By Jose R. Villanueva

As originally published on the Listen & Be Heard Weekly1, August 31, 2005.

There is a science to the Martial Arts. It has an axiomatic structure, which allows it to be in existence as a viable activity. Axiomatic is derived from axiom, which means – "that law or agreement that predicts future end result or that law or agreement that creates an effect when applied." Every system of Martial Art is operating more or less on some axiomatic structure that creates a body of knowledge. There are techniques in the Martial Arts, so the question that should be asked is, "Why does a technique work?" It is very simple. A technique has an anatomy. For example, you cut open a cadaver, and you will find parts that make the body function. The anatomy of a technique is timing, accuracy, and range.

Timing is an important aspect to a technique. Timing is defined as the "exact moment." As long as one's estimated time of arrival of one's techniques is exact, then one has one-third of the formula for success. It is not that a person increases speed as it is that the person must do a better job of estimating the exact moment. One's timing must be better than his opponent's timing in order to derive success. For example, a person attempts to throw a punch to the chest, but throws it one second too late. The opponent closes up the target or moves away; therefore, the punch will either hit air, be blocked or hit something other than the intended target. Awareness in present time allows one to have the ability to have proper reaction time.

Accuracy is the next third of the formula for a technique. Accuracy is defined as the "exact location." When a person applies a technique, he better have accuracy. Otherwise, he will not have any success in application. How can any technique be effective if a person cannot hit a target? A person can have a whole repertoire of techniques, but they will be rendered useless if exact locations cannot be hit. For example, a person throws a punch, but the defender attempting to block the punch missies the block. It is very simple. He gets hit.

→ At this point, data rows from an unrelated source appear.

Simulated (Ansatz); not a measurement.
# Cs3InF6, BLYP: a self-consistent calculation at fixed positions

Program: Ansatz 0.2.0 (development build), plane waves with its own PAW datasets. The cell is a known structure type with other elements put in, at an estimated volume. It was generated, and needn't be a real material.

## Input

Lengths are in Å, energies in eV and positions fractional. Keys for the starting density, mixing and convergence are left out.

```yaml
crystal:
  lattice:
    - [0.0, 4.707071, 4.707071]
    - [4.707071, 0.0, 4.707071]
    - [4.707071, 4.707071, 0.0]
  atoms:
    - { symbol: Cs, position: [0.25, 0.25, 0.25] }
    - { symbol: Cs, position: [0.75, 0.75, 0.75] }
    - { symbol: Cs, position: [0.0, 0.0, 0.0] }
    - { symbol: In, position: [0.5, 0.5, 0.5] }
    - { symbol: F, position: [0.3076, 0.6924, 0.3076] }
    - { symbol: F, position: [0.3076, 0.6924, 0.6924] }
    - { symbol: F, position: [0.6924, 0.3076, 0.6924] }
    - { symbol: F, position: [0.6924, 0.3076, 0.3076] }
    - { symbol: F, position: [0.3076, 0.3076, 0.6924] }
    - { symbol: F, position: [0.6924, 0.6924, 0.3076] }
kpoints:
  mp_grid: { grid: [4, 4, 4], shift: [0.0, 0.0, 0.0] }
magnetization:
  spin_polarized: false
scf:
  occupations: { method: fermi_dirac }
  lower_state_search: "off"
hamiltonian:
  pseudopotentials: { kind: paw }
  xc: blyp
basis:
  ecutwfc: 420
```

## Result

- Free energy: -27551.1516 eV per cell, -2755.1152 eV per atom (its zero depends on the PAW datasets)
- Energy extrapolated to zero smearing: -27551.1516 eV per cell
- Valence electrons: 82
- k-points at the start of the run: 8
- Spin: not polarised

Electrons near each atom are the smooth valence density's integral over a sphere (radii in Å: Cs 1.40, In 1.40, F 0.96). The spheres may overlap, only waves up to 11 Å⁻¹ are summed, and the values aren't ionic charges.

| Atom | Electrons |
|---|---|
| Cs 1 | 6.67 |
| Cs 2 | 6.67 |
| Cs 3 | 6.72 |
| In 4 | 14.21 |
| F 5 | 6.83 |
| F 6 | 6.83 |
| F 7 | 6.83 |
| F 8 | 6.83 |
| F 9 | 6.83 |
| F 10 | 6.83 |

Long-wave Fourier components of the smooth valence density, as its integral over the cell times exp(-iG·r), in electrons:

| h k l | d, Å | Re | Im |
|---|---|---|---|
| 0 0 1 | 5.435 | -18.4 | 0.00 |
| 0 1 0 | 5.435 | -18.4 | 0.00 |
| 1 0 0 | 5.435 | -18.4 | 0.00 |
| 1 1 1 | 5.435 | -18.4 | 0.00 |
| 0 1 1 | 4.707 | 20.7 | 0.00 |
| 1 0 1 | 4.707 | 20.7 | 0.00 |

Range is the final third of the formula. It is defined as the "exact space; distance." A person can have two-thirds of the formula operating, but incorrectly estimating proper range will cause the technique to fail. For example, if a person throws a kick that is too close or to far from the opponent, the kick will get jammed or will hit air.

Any practitioner must pay attention to timing, accuracy, and range when applying techniques. They align together as a whole to derive an exact result. The end phenomenon is a successful technique. Each aspect can be isolated. They have been proofed through observation and experimentation. If one is still skeptical, try to apply a technique missing one, two, or all three aspects of a technique. The truth will be expressed by one's own observation.